What is the difference between "either A is true or A is false" and "either A is true or ~A is true?" I have an intuitive sense that they are two very different statements but I am having a hard time putting why they are different into words. Thank you.

I think you're getting at the difference between the principle of Bivalence (there are only two truth values—true and false) and the Law of Excluded Middle: 'P or not-P' is always true.

Suppose there are some sentences that are neither true nor false. That might be because they are vague, for example. It might not be true to say that Smith is bald, but it might not be false either; it might be indeterminate. So if S stands for "Smith is bald," then "Either S is true or S is false" would not be correct. Our assumption is that S isn't true, but also isn't false. However, if by "not-S" we mean "S isn't true," then "S or not-S" is true. That is, bivalence would fail, but excluded middle wouldn't.

But as you might imagine, there's a good deal of argument about the right thing to say here.

I presume that you're using the formula "~ A" to abbreviate "It is not true that A" rather than "It is false that A." If my presumption is wrong, then this response may not answer your question.

Where A is some proposition, I see no difference between "It is not true that A" and "It is false that A": Every proposition that isn't true is false, and every proposition that isn't false is true.

However, the same doesn't hold if A is, instead, some sentence. For a sentence can fail to be true without being false. To use an admittedly controversial example: the self-referential sentence "This sentence is not true" is neither true nor false, because the sentence fails to express any proposition in the first place (including the proposition that the sentence isn't true!). Any false sentence is not true, but a sentence can fail to be true without being false.

But perhaps you meant to use the formula "~ A" to represent rejection or denial of the sentence or proposition A. Some philosophers distinguish between (1) rejecting or denying A, on the one hand, and (2) asserting (something) that (implies that) A is false, on the other. See this SEP entry. I myself don't find their view plausible.

Perhaps I could add something here too—and perhaps it will be useful: You are right that there is a difference between the two statements that you offer, and the difference has become more significant with the rise of many-valued logics in the 20th and 21st centuries.

If one says, “A is either true or false,” then there are only two possible values that A can have—true or false. But if one says, “either A or not-A is true,” then there might be all sorts of values that A could have: true, false, indeterminate, probably true, slightly true, kind of true, true in Euclidean but not Riemannian geometry, and so on. The first formulation allows only one alternative to “true” (namely, “false”), but the second formulation allows many alternatives. The second formulation does indeed require that at least A or not-A be true, but it puts no further restrictions on what other values might substitute for “true.” (For example, perhaps A is true, and yet not-A is merely indeterminate.)

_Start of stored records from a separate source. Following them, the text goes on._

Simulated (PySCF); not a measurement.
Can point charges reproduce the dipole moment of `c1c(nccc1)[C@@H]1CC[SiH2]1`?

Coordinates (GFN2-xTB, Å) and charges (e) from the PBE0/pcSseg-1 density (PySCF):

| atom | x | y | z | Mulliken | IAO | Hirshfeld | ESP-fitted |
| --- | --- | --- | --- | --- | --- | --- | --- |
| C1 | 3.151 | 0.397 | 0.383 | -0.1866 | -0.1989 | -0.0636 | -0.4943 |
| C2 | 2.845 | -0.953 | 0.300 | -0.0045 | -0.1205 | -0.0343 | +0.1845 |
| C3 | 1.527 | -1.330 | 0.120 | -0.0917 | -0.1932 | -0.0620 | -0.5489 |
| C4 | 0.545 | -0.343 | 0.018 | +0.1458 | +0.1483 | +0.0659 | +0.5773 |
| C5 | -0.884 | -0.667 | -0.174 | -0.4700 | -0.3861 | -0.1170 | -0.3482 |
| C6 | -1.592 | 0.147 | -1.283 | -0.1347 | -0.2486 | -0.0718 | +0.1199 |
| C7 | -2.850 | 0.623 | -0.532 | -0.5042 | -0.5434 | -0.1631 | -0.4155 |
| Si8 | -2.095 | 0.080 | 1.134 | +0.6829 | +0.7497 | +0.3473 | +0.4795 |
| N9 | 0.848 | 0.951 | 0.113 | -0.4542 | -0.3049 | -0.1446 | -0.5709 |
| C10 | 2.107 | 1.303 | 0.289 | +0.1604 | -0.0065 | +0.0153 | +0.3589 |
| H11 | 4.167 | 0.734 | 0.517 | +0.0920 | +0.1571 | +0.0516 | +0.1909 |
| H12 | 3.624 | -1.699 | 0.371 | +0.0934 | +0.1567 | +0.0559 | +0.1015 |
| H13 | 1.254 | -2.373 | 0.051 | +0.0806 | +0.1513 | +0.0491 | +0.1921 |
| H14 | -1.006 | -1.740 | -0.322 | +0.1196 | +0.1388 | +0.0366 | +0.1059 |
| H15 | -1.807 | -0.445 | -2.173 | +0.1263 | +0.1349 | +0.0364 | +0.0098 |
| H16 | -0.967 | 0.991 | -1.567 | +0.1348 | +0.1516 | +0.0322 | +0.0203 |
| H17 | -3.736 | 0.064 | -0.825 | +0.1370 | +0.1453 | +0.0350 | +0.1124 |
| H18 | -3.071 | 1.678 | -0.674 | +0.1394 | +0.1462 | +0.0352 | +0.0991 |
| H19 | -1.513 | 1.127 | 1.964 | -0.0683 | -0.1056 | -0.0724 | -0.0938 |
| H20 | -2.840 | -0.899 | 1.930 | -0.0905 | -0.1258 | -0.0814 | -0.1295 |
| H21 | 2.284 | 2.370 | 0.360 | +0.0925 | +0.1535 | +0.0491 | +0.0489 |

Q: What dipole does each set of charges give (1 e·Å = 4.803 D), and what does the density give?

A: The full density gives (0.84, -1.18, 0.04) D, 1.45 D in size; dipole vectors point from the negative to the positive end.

The advantage of sticking to the first formulation (often called the principle of bivalence) is that it forces us to reason from propositions that describe what is definitely so or not so, and as a result, we can actually prove things. (After all, if we were to give reasons that were neither true nor false, then our reasons would seem to end up proving nothing. Imagine, for example, someone saying, “I believe this conclusion for a good reason, but my reason is neither true nor false.” Moreover, if the conclusions we wanted to prove were also to turn out to be neither true nor false, then they would remain unprovable; what would it mean, one might ask, to “prove” the untrue?) Considerations of this sort led Aristotle to believe that scientific knowledge always depended crucially on propositions of argument that had to be true or false.

On the other hand, there are many situations in life where our ideas are so vague and indefinite that the best we can say is that a particular proposition seems somewhat true, or true to a certain degree, or true for the most part. (For example, Aristotle held that propositions of ethics were sometimes only “true for the most part.” In the Middle Ages, a number of logicians wanted to use “indeterminate” as a truth value, in addition to true and false, and in the 20th and 21st centuries, logicians have experimented increasingly with the idea that there could be many truth values, in addition to true and false. As a result, there are now various systems of many-valued logic, including so-called fuzzy logic, which assigns numerical degrees of truth to different propositions.)

All the same, the principle of bivalence still plays a fundamental role even in systems of many-valued logic, albeit at a higher level. (The second formulation that you have cited is now termed the law of excluded middle, though before the development of many-valued logics, the two formulations would have amounted to the same thing.)

Specifically, many-valued logics assign different values to various propositions and then draw conclusions from the assignments. (For example, if A is “somewhat true,” then one can conclude that A is not “entirely false.”) Nevertheless, such systems always rely on at least two crucial assumptions: (1) the propositions in question, such as A, do indeed have the assigned values or they do not, and (2) these propositions cannot both have the assigned values and not have them. The first assumption is the principle of bivalence all over again, though at the “meta” level (meaning that it applies, not to A, but to statements about A, that is, to the statements of A’s truth value). And the second assumption is the traditional law of contradiction. (For more on the law of contradiction, you might see Questions 5536 and 5777.)

In other words, the propositions treated by a system of many-valued logic are typically imprecise and indefinite, and what a many-valued logic then does is allow us to talk in a precise and definite way about the imprecise and indefinite. To achieve this result, however, the system’s own statements must be definite, and to achieve coherence, the system’s own statements must also be noncontradictory. By contrast, if one were to relax these restrictions on the system, then all one would get would be an indefinite discussion of the indefinite, or an incoherent discussion. And if this last result were all that one hoped to achieve, then there would be no need to build the system in the first place. Instead, just leap from bed in the morning, and without drinking any tea or coffee, start talking. If you are like me, you will then arrive almost instantly at the appropriate level of grogginess.